Now that President Donald Trump has taken an apparent stand on banning transgender people from the military — that is, if the “Real Donald Trump” Twitter account wasn’t hacked — a curious thing is happening in the reply section of Trump’s Twitter account. Whereas many people are reminding President Trump that he claimed to support the LGBTQ community and noting that plenty of transgender people are already serving in the military and fighting for our country, others are posting Bible quotes and references to Christianity in Trump’s reply section.
Tweets like those below state that the person is praying for President Trump or hailing Trump as some sort of “God, guns and country” hero in the wake of his military ban on transgender people. All the talk about Trump “cleaning up” the military through a “focused and decisive” effort that some folks feel banning transgender people would accomplish is misguided and an improper use of Christian principles and thought.
Online, you’ll find endless exegesis about Bible verses related to transgender issues, even if you won’t find the exact word “transgender” in Scripture. And you’ll also find The Greatest Commandment, as reported by Bible Hub.
“…and you shall love the Lord your God with all your heart and with all your soul and with all your mind and with all your strength.’ The second is this: ‘Love your neighbor as yourself.’ No other commandment is greater than these.”
That kind of love means praying for one another and not judging each other harshly. It means not being an undercover Christian who is secretly having adulterous affairs but looking down our noses at gay or transgender people as if they are somehow worse than us. It means not disparaging or hailing any first ladies for her naked photos, remarkable beauty, or calling them racist names and posting memes comparing them to monkeys or prostitutes, all the while professing the name of Christ in our bios.

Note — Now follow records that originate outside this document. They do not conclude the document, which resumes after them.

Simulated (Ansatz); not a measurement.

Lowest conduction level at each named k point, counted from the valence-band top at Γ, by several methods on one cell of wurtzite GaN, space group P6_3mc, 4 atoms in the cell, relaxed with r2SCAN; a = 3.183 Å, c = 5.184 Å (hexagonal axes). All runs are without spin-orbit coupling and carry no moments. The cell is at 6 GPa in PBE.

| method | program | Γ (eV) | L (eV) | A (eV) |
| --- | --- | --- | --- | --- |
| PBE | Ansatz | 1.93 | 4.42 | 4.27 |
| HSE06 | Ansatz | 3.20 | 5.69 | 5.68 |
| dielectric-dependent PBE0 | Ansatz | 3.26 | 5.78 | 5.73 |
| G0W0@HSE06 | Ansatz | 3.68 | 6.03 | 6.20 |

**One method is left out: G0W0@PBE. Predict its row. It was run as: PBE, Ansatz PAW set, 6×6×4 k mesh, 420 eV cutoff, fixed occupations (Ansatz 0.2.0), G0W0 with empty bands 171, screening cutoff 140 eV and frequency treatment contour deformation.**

Being a Christ follower is not a license to wholeheartedly forget anything we’ve done or are currently doing wrong in the eyes of the Lord, which roam the earth. Instead, it means admitting our own sins and sharing how the blood of Christ cleaned us up, something not of our own doing, since we didn’t have a crown of thorns pressed into our heads or take lashes and naked beatings and embarrassingly and painfully hang on a cross until we breathed our last breaths.
Being a believer means remembering that “there but for the grace of God, go I.”